Appeal Process for
Credit Union Officials
The People
of Colorado created the Division of Financial Services (“Division”) to
impartially enforce federal and state laws, rules, and regulations. Consumer Protection is our mission. The Division seeks to promote public
confidence by proactively executing vigorous regulatory programs. A number of laws, rules, and regulations bind
industry and regulators to strict standards for performance. They also provide the boundaries that help define
industry standards and regulatory authority. When a difference of opinion
emerges between a credit union and the Division, it is important for credit
union officials to understand their rights; that an appeal process exists, and it
is available to them. To meet this need,
the Division has created this article to educate credit union officials and
other interested parties concerning the appeal process. This easy-to-read overview provides a basic
explanation about how an appeal can be initiated and elevated. By following the links provided to specific
instructions and technical reference material, the overview serves as a
framework for an in-depth study and guide for someone seeking to navigate the appeal
process.
Background:
Examinations
are conducted to determine the level of risk a credit union poses to its members
and to the federal National Credit Union Share Insurance Fund (“NCUSIF”). Examinations are designed to be risk-focused in
nature and focus on seven standard areas of risk that include credit, interest
rate, liquidity, transaction, compliance, strategic, and reputation risk. The principles of risk-focused examinations
are carefully considered and incorporated in an analysis to form a CAMEL rating. The CAMEL rating is a temporary assessment of
the credit union’s financial condition and its operations in the areas of
Capital Adequacy, Asset Quality, effectiveness of Management, Earnings, and Asset
and Liability Management. The rating is
an internal tool reserved for regulators whereby field examiners can
communicate the perception of risk posed by a credit union. It is based on the examiners’ interpretation
of risk-focused results and also incorporates subjective perspectives contributed
by examiners concerning perceived risk. Economic
factors also contribute to the thought process that determines a CAMEL
rating. The CAMEL rating is documented
in a Report of Examination that is written
and submitted to the Colorado Commissioner of Financial Services (“the Commissioner”)

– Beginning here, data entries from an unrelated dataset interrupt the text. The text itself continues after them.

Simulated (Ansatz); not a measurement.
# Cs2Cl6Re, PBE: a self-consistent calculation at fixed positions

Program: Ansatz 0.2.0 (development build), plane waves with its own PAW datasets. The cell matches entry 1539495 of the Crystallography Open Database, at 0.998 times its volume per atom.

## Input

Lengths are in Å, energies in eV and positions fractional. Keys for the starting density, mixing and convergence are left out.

and to the federal regulatory agencies. The final CAMEL rating issued by the Division
is not eligible for an appeal because it is an internal regulatory tool to
measure perceived risk, and to determine what additional supervisory measures
should be considered. The rating is
commonly shared with senior managers at the credit union and the Board of
Directors (“BOD”) so that officials responsible for making critical decisions may
better understand the examiners’ regulatory concerns. A CAMEL rating cannot be appealed, and in certain cases may be withheld from
credit union officials.
At times, differences
of opinion between officials and regulators arise following a full-scope
examination or an interim supervisory contact conducted by the Division concerning
the content or remedies stated in the draft Report
of Examination issued to the Commissioner and shared with the subject credit
union’s officials. To proactively avoid
a misunderstanding, it is helpful if officials understand that the examination
process conducted by Division is a unilateral one, existing for the regulators.
In other
words, an examination is performed first, the examination report written, and
CAMEL rating assigned by an examiner in order for regulators to meet their responsibilities. The examination report in its entirety is not
written for the purposes of the credit union’s leadership, nor is a CAMEL
rating intended to be a measurement tool for use by Management or the BOD. Instead, the CAMEL rating is meant for the Commissioner
and federal regulators to determine existing or potential risks to safety and
soundness, and to be a guide for developing corrective actions. There is a strong possibility that subjective
perspectives and observations provided by examiners will be incorporated in a Report of Examination. The subjective aspects of a Report of Examination make it a valuable
tool for regulators, but an inadequate resource for Management and BOD to use as
a performance scoring tool. While there may
be a small section dedicated to demonstrated success, the substantial purpose
of the examination report is to document existing and potential risks and
operational weaknesses.
One
The Examiner in Charge (“EIC”) –
First Contact in the Appeal Process:
Field
examiners are responsible for conducting on-site examinations of
state-chartered credit unions. They are
the primary eyes and ears of the Division as they fulfill duties to gather,
document, investigate, verify, and analyze information. Conclusions drawn by examiners are expected
to be accurate, and fully supportable by documentation or by memory; and by
sound analysis. Ratings and concerns
should likewise be supportable and clearly communicated to the credit union’s
leadership. Remedial plans of action
should be discussed with officials with the goal of achieving voluntary cooperation
and consensus solutions. Whether an
examination is conducted by a single examiner or a team of examiners, each
examination will be supervised by the Examiner in Charge (“EIC”). Any efforts to appeal a difference in opinion
concerning findings or regulatory remedies should be initiated with the
EIC. The EIC should be intimately aware
of the financial condition, relevant issues, and ongoing monitoring
activities. While on-site, the EIC is
available to meet with officials for face-to-face discussions.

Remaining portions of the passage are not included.